To celebrate, LAMBDA Alliance, Montana Western’s LGBT club, hosted a Coming Out reading on Oct. 8. Six people shared stories or poems about coming out at Thursday’s reading.

“It’s important to share your stories so you can identify with others, which brings you closer to them,” explains LAMBDA Alliance president Rebecca Davis. “Everyone needs to know they’re not alone.”

After the reading, LAMBDA Alliance teamed up with Montana Western Campus Corps to stake signs around campus. Each sign featured a different famous person who is of the LGBT community, including world leaders, actors, musicians, writers, and athletes. Davis says they wanted to include a variety of different people to challenge the stereotypes of who gay people are.

“There are people who think there are not athletes who are gay or lesbian,” explains Davis. “It makes you stop and think about those stereotypes.”

The signs also raised awareness in the Montana Western community about LAMBDA Alliance’s active involvement on campus.

“We staked the signs to make our presence here known, to bring back the idea that not everyone on this campus is straight,” explains Davis.

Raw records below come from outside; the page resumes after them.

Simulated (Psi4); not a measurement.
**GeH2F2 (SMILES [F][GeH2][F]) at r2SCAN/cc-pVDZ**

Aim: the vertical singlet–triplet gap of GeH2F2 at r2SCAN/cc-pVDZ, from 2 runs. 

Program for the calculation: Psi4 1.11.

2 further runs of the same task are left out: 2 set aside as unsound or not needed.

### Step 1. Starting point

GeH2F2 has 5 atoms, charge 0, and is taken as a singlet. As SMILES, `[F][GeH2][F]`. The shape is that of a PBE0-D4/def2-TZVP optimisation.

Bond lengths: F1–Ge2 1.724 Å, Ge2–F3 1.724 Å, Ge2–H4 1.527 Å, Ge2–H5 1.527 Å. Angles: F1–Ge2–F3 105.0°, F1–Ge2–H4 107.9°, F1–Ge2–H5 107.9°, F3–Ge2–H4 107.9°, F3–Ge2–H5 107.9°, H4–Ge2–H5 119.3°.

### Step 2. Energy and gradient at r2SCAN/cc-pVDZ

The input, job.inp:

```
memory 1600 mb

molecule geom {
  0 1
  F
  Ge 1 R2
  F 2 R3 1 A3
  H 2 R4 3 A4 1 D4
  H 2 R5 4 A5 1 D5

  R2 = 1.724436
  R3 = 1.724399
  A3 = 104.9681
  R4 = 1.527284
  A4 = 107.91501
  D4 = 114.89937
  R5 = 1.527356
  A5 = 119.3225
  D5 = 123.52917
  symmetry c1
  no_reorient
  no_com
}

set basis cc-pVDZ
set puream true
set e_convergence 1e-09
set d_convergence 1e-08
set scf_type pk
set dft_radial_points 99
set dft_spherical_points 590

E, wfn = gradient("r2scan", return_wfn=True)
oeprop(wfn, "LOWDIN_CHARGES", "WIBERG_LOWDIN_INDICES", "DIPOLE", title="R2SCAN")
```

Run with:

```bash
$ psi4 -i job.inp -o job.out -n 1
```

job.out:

The group’s goal was receive greater acceptance on campus by raising awareness of their presence.

“We feel like our presence needs to be known,” says Davis. “We face a lot of discrimination – not just in the world or in government, but also on this campus.”

The efforts toward acceptance were soon evident when a student tore down one of the signs. Another student, Bernice Wigen, observed the vandalism and confronted the other student.

“Bernice didn’t just stand by and watch what was happening,” explains Davis. “She stood up and said something. LAMBDA is important, but it’s good to see straight people stand up for queer rights. It sets a good example of how we need to be humans to each other.”

The help LAMBDA received from Campus Corps is another testament to the changing mindset of the Montana Western campus.

Davis says LAMBDA Alliance will continue to raise awareness on campus, and the group will continue to be a source of acceptance.

“LAMBDA is here to provide a safe place for people who are queer and straight, so there is someone you can be with and talk to without feeling endangered,” Davis explains. “We are a source of good friends and good people.”

LAMBDA Alliance meets in the student lounge across from Stageline Thursday evenings at 6 p.m.